Then again, those were the halcyon dot-com bubble days, when investors threw money at anything. At the time, a lot more ink and, in many cases, investor money was spilled on the likes of companies with hotter business models and cooler names than SPS Commerce. Who could forget NetPerceptions, Wwwrrrr, University.com, Shopforschool.com and Interelate?

They are all gone, but SPS Commerce just reported its 39th consecutive profitable quarter.

Not that it wasn't touch and go. Archie Black, who was hired as SPS's chief financial officer, earned a battlefield promotion to CEO in 2001. The company, which employed 200 at the time, would ultimately shrink to 75.

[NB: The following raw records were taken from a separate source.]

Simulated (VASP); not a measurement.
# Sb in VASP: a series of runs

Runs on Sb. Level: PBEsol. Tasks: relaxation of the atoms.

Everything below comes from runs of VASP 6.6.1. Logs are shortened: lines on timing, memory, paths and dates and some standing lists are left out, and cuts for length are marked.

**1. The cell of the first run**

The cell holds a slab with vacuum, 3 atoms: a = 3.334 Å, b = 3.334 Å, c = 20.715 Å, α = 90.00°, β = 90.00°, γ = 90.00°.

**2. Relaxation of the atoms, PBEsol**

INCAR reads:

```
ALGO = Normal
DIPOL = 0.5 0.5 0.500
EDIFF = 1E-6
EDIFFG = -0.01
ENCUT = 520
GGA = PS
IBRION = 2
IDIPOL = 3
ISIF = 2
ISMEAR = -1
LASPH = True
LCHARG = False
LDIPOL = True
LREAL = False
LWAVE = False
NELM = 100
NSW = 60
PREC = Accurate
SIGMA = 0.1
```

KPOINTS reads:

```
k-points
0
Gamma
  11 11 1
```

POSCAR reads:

Black quickly focused all of SPS's efforts on developing the company's supply chain management software. Instead of packaging a program that customers would have to buy and install, SPS offered a subscription service delivered over the Web.

This was long before "cloud computing" became a megatrend, but thousands of vendors who work with the nation's retailers were quick to grasp both the importance and convenience.

Today, 12,000 customers pay a monthly subscription to use SPSCommerce.net, a central hub that enables them to link their supply chain systems with major retailers like Target, Wal-Mart, Macy's and Safeway.

"They've been able to build the business slowly over time, but with high retention rates with people who really value their business," said Michael Gorman, a board member and investor since 1998.

Black recently opened a 15-person office in Beijing, but most of the actual work for Asian customers is performed in the Twin Cities, where SPS employs 325. Black said he's never had to consider relocating the company to lure more tech talent. His senior management team includes former high ranking employees at Microsoft and Oracle who were based in Minnesota. The company's chief financial officer came from Amazon.com.

Black also rejects the notion that something in Minnesota's water or air -- the so-called cabin culture -- makes us less inclined to take the entrepreneurial plunge. If so, how to explain Compellent or Digital River, an Eden Prairie-based firm with more than 1,200 employees and a market cap of $1.3 billion?

"I don't buy it at all," Black said.

Gorman, a managing partner at the venture firm Split Rock Partners who has been investing in Minnesota technology companies since the mid-1990s, sees an increasingly fertile sector at the moment, with the likes of Alvenda, which has developed an e-commerce platform for Facebook and other social media.

"Regions can be dramatically changed by one or two companies," Gorman said.

Sound crazy? Look at Chicago, home to Groupon. A year ago, the company had 124 employees. Now it has more than 3,000, and earlier this month it turned down a $6 billion offer from Google.

Corporate acquisitions are one of the most sincere forms of flattery, so in this light Compellent's sale is encouraging. It proves that Minnesota can still be relevant in technology circles, and it means there's a new group of technology millionaires with money to invest.